Last week the Mercury revealed how libraries, youth centres and bus services could be lost unless volunteers take over running them.

Council leader Nigel Ashton labelled the slashing of budgets as the ‘most severe financial challenge the council has ever faced’.

But the alliance called on people to show their dissatisfaction against the cuts claiming that the mantra of ‘we are in it together’ did not stack up.

Helen Thornton, of public sector workers’ union Unison, said worse is to come and questioned the long-term vision for the council.

She said: “The council will tell us they have no option that they have to (make cuts) because centralGovernment, which is true to some extent, but this is a council which has misspent a lot of money.

“If the people of North Somerset and Britain do not stand up to defend public services then the outlook for every single one of us is bleak. We have to act now before it’s too late.”

The decision to cut bus subsidies was also labelled as short-sighted, after lengthy campaigns instructing commuters to use public transport rather than a car.

Pill councillor Donald Davies said the current services were poor compared to other UK cities such as Manchester and London. He said, even before the cuts, trains and buses were regularly overcrowded and infrequent.

And changes to public sector pensions were heavily criticised with a spokesman from the National Pensioners Convention warning that the state pension would soon not be sufficient to keep the elderly above the poverty line.

Ms Thornton said: “The people of Britain, including those living in North Somerset, have not yet woken up to the dangers posed by the Tory-led government’s plans for Britain, which amount to a complete dismantling of the welfare state.

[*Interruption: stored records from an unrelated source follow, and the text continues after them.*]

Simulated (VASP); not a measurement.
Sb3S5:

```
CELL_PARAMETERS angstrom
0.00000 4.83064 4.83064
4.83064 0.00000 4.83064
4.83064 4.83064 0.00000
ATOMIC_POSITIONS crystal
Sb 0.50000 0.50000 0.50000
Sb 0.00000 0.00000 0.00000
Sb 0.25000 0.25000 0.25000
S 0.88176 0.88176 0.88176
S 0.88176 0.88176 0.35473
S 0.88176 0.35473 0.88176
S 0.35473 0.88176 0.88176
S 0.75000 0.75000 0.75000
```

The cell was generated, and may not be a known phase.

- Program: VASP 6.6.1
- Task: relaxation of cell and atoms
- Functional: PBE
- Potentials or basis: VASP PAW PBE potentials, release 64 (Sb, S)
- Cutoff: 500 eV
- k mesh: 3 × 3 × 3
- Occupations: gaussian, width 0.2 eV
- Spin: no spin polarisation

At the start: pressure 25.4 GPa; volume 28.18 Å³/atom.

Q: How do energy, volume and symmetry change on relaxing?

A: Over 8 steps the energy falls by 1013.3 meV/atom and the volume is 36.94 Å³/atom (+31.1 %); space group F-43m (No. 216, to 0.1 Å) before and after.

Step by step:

“We believe that the cuts are unfair because they hit the poorest and most vulnerable the hardest and unnecessary because there is an alternative to cutting the deficit - taxing the banks and other financial institutions that caused the economic crisis.”

She said that a vote would be taken with regards strike action if the Government continued with plans to change public sector pensions. Any potential strike would take place on November 30.